“Old Person” Jobs
Did you know there is such a thing? The New York Times recently ran an article, More Older People Are Finding Work, but What Kind?, that features a new brief from the Center for Retirement Research. The Times article explains
As men and women 55 and older looking for employment probably suspect, at a certain point the kinds of jobs available to them narrow significantly. New research by Matthew Rutledge, an economist at the Center for Retirement Research at Boston College, found that they are increasingly being funneled into what he describes as “old-person” jobs.
And not surprisingly, older workers with the least education have the narrowest set of opportunities, though Mr. Rutledge found this effect was small.
It turns out that “old-person” jobs are a mix of high-skilled service work (like managers, sales supervisors and accountants) and low-skilled service work (like truck drivers, janitors and nursing aides). Absent from the top of the list are jobs calling for a fair amount of physical labor. Jobs in farming, manufacturing and repair represent less than a quarter of all new hires in this age bracket.
The brief from CRR, How Job Options Narrow for Older Workers by Socioeconomic Status offers these findings
-
Job-changers over age 50 increasingly end up in “old-person” jobs, with a high share of older hires relative to prime-age hires.
-
These basic findings hold by gender and by education.
-
However, the overall outlook has improved since the late 1990s for all groups, particularly for older women with more education.
-
Also, older job-changers hired into “old-person” jobs are paid no less than other jobs.

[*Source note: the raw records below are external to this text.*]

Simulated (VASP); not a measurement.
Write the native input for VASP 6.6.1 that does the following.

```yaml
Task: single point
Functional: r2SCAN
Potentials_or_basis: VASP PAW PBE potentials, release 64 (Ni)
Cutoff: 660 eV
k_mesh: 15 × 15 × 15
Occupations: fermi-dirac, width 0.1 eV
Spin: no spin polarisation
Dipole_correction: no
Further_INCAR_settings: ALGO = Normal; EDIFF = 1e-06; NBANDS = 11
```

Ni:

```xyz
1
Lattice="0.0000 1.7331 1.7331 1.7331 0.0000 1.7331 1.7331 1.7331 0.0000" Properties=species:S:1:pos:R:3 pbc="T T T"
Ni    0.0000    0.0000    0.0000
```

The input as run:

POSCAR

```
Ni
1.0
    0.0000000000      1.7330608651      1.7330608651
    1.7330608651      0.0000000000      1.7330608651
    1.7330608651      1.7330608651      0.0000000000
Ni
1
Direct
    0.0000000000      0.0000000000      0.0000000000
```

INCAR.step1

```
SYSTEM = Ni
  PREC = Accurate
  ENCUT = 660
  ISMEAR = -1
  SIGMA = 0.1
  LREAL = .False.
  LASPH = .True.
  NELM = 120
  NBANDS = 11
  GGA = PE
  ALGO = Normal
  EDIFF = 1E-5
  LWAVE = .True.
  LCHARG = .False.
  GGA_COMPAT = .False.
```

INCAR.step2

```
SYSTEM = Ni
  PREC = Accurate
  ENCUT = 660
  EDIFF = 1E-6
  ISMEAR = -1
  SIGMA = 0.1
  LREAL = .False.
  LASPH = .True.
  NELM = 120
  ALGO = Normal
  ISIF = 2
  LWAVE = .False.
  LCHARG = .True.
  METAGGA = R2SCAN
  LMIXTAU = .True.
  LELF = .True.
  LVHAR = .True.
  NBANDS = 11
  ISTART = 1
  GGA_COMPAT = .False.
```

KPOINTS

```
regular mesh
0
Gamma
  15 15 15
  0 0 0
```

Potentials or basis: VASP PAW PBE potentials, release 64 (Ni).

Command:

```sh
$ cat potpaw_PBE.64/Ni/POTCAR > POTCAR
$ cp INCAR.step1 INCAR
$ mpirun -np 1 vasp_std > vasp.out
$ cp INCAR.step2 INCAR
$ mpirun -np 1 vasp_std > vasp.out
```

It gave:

The full brief, available here as a pdf, examines “suitable” employment, with the introduction explaining
The ability of older job-changers to find “suitable” employment affects both their current income and their ability to work long enough to secure an adequate retirement income. One measure of suitable employment is the range of occupations available to them. This brief, based on a recent study, assesses the extent to which occupational options narrow for workers as they age from their early-fifties to their mid-sixties and whether the pattern varies by gender or socioeconomic status, as measured by education level.
Back to the Times article, which lists most and least common “old person” jobs (hint-lawyers are in the “least common” category). The Times story also discusses several other studies regarding elders in the work force. This would be a great article to include in an unit on economic security or in a discussion regarding ageism.